The government’s tax collection from the Dhaka Stock Exchange edged down to Tk 23 crore in November from Tk 23.27 crore in the previous month as the market remained dull for the second consecutive month.
Although the government’s tax collection from daily transaction of investors increased by Tk 3 crore in November, tax collection from capital gains made by sponsor-directors declined by Tk 3 crore in November.
The National Board of Revenue received Tk 18.4 crore in tax on turnover and Tk 4.6 crore in tax on sponsor-directors’ capital gains from share sales in November.
In October, the NBR received Tk 15.69 crore as turnover tax and Tk 7.5 crore as tax on sponsor-directors’ capital gains from share sales.
The tax collection in November was the lowest after June this year when the NBR collected only Tk 12 crore from the bourse.

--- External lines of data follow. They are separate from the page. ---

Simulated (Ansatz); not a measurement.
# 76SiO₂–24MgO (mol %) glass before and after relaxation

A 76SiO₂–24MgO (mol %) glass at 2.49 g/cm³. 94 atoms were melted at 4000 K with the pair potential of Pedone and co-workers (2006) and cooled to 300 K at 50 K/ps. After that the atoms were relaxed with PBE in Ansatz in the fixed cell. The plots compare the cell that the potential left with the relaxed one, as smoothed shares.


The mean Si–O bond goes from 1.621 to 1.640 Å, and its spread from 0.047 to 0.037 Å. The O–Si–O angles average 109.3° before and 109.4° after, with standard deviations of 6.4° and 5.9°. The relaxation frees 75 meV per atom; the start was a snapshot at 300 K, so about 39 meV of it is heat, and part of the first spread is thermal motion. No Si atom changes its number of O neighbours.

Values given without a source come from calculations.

After June, the tax collection from the bourse doubled in July and increased further in the next two months as the market was bullish during the period.
But, during the last two months, the tax collection declined as the market was going slow.
The government’s tax collection from the bourse depends on the turnover on the stock exchange and sponsor-directors’ capital gains.
The consolidated turnover on the bourse in 22 trading sessions increased by 17.35 per cent to Tk 18,421.79 crore in November from Tk 15,697.42 crore in October.
The average daily turnover on the DSE increased in the month to Tk 837.35 crore compared with that of Tk 713.51 crore in October.
Under the Income Tax Ordinance 1984, the DSE collects 0.05 per cent tax on turnover from brokerage houses, which collect the tax from investors on their (investors) daily transactions, and 5 per cent tax on capital gains made by sponsor-directors and placement-shareholders.
The bourse on behalf of the government collects tax as per the revenue board-set guidelines and submits the tax to the NBR department concerned.
Single-month tax collection by the government from the DSE hit a record high in November 2010 when it received Tk 47.71 crore, thanks to the market boom in 2009-2010.